By any reasonable measure, the past three months have been among the most aggravating quarters on record for the investment markets. The debt ceiling debate, constant dithering in Europe over whether or not Eurozone members should be allowed to default on their sovereign debt, partisan bickering, the downgrade of U.S. government debt, continued unemployment and a general unsettled feeling about the economic recovery have all combined to put investors in a pessimistic mood. When people are pessimistic about the future, they sell–as they did, steadily and persistently, through what will be remembered as the gloomy summer of 2011.
But is the outlook all negative? We would argue that it is not. For example:
- Supply shortages of oil have eased from the start of the year, causing oil prices to drop. This results in more money in the pockets of drivers (to save or pay down debt perhaps).

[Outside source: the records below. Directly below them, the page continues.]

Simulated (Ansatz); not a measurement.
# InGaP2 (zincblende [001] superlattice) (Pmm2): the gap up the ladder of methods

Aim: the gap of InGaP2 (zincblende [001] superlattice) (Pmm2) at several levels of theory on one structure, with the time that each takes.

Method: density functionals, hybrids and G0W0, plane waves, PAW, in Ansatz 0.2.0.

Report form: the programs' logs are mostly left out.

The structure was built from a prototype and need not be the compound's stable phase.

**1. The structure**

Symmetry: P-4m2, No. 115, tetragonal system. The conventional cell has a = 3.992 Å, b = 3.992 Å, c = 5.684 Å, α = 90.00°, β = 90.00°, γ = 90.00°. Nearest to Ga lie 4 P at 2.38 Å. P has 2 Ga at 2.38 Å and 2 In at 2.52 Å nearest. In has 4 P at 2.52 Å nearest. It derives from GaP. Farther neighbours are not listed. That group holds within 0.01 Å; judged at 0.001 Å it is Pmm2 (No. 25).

- Consumers have paid down enormous amounts of debt over the past three years, bringing them in line with where the consumer debt burden has been for the past 30 years.
- Mortgage rates are at historical lows (in the high 3%’s) leaving those who qualify with lower payments and more cash in their pockets.
- Corporate profits and cash levels remain at record high levels (over $2 trillion), making cash available for dividend distributions, share buy-backs, acquisitions, mergers and growth.
With any good news hiding behind headlines about U.S. and European sovereign debt levels, it is hard to predict that the markets will rally decisively. But it is also difficult to bet against a sudden shift in sentiment, especially since there have been so many in the past few years. The wisest investors tend to see the optimistic side of the situation when the markets are the gloomiest, and see the dark clouds gathering when everyone else is enjoying a strong run-up in stocks.
Despite what you hear on the financial news channels, nobody really knows how long stocks will remain “on sale” or how long it will take for the global economy to finally sort itself out and begin growing consistently again. We DO know, from past experience, that eventually the economy recovers from even the most severe shocks, and (again, eventually) the markets return to an upward trajectory. History tells us that a recovery is inevitable, and it is likely underway somewhere behind the negative press, partisan bickering and occasional market panics.
When investors figure that out, there will most likely be another bull run and people in that happy time will forget all over again that stocks can go down as well as up. That’s when you’ll hear our lonely voices talking about downside risks and the advantages of holding sizeable allocations to low volatility assets.